Monoids for Data Scientists

This is the beginning of a blog series in which I’m going to try to bridge two of my main programming interests, data science and strongly typed functional programming. If you’re reading this I assume you’ve perhaps heard some of the intimidating sounding concepts coming out of the functional programming communities, and hope to learn more about them. Some of the terms I’m hoping to cover include concepts like functor, monoid, and the ever popular monad. I’m going to try to explain these concepts with accessible examples using data structures that will be familiar to people who do data science. I’ll be using R for most of the examples with references to haskell where useful.

I’ve chosen to begin this adventure discussing monoids. I think monoids are an ideal starting point because they are relatively simple to describe and immediately point to best practices for designing reusable code. Monoids are also an appealing start point because they appear early in abstract math curricula, and are relatively foundational.

Monoids

Sets and functions form the building blocks of modern mathematics, and by extensions functional programming. If sets and functions are the building blocks, monoids are one of the simplest structures you can think to build out of them. You take one set, and a bunch of two argument functions following three rules and you have yourself a monoid. The technical definition of a monoid is a set together with an operation \(\oplus\). The operation needs to have the following properties (or satisfy the following “laws”).

The operation needs to take two elements of the underlying set and produce another element of the set.
The operation needs to be associative. This means if I have \(A \oplus B \oplus C\) it doesn’t matter if I do \(A \oplus B\) or \(B \oplus C\) first, so I can arbitrarily bracket monoidal operations.
The operation needs to have an identity element. This is an element of the underlying set that doesn’t change the result of the monoidal operation, we’ll call it O for now. The condition for O is that \(A \oplus O = O \oplus A = A\)

A handy slogan for remembering what monoids are all about:

Monoids are the essence of putting things together.

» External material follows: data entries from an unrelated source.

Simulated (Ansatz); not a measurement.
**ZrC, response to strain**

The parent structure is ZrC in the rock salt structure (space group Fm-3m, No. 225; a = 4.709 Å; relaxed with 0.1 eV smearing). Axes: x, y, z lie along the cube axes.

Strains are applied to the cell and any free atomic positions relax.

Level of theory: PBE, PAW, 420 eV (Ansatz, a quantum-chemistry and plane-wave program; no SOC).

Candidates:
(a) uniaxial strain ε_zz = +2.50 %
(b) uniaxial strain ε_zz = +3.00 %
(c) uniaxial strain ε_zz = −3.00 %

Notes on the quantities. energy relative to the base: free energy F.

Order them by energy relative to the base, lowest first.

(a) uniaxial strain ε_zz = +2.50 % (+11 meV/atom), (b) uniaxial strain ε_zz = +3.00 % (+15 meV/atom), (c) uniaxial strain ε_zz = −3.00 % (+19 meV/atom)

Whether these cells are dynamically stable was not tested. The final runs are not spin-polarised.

Let’s make this concrete with an example. For simplicity we’re going to say that any type in our programming language can be a monoidal set. We’re swapping “type” for “set” in the above definitions. This isn’t a big stretch: you can imagine the integer type in R as the set of all integers that you can store in 64 bits of memory. One type we might consider is the type of numeric vectors.

A first monoid

Numeric vectors with concatenation and an empty vector form a monoid

Now if our set of values is all the numeric vectors, we can take R’s c function as the monoidal operation. Let’s check that this is indeed a monoid. First we’re going to make an infix version of c so it looks like our equations above.

"%c%" <- c

Does applying the monoidal operation to two elements of our set give another element of that set?

A <- 1:3
B <- 4:7
C <- 8:10

class(A); class(B); class(C)

## [1] "integer"

## [1] "integer"

## [1] "integer"

class(A %c% B %c% C)

## [1] "integer"

Great, our monoidal operation appears to preserve the type. Is it associative?

v1 <- (A %c% B) %c% C
v2 <- A %c% (B %c% C)

all.equal(v1, v2)

## [1] TRUE

Sure is! And now do we have an identity?

O <- integer(0)

v1 <- A %c% O
v2 <- O %c% A

all.equal(v1, A)

## [1] TRUE

all.equal(v2, A)

## [1] TRUE

Great. So it looks like we have a monoid. Now let’s try to think of some more. What about data.frames and dplyr’s bind_rows?

suppressPackageStartupMessages(
  library(dplyr)
)

"%b%" <- bind_rows

A <- data.frame(x = 1:10, y = 21:30)
B <- data.frame(z = 31:40)
C <- data.frame(q = 501:510, r = 401:410)

class(A); class(B); class(C)

## [1] "data.frame"

## [1] "data.frame"

## [1] "data.frame"

class(A %b% B %b% C)

## [1] "data.frame"

Looking good so far. Associativity?

v1 <- (A %b% B) %b% C
v2 <- A %b% (B %b% C)

all.equal(v1, v2)

## [1] TRUE

Great! And now identity:

v1 <- A %b% data.frame()
v2 <- data.frame() %b% A
all.equal(v1, A)

## [1] TRUE

all.equal(v2, A)

## [1] TRUE

So data.frames under row_binding form a monoid. As you can probably start to see monoids are everywhere. Ok one more example of a monoid before we start to discuss why this idea matters.

`%+%` <- `+`
A <- 1
B <- 2
C <- 3
O <- 0

So our monoidal operation is addition, our class is 1 element integer vectors and our identity element is zero. As we know from math class addition is associative, adding zero doesn’t change our sum, so – heck yes this is a monoid. In fact when I think of monoids, my go to example is numbers with zero and addition.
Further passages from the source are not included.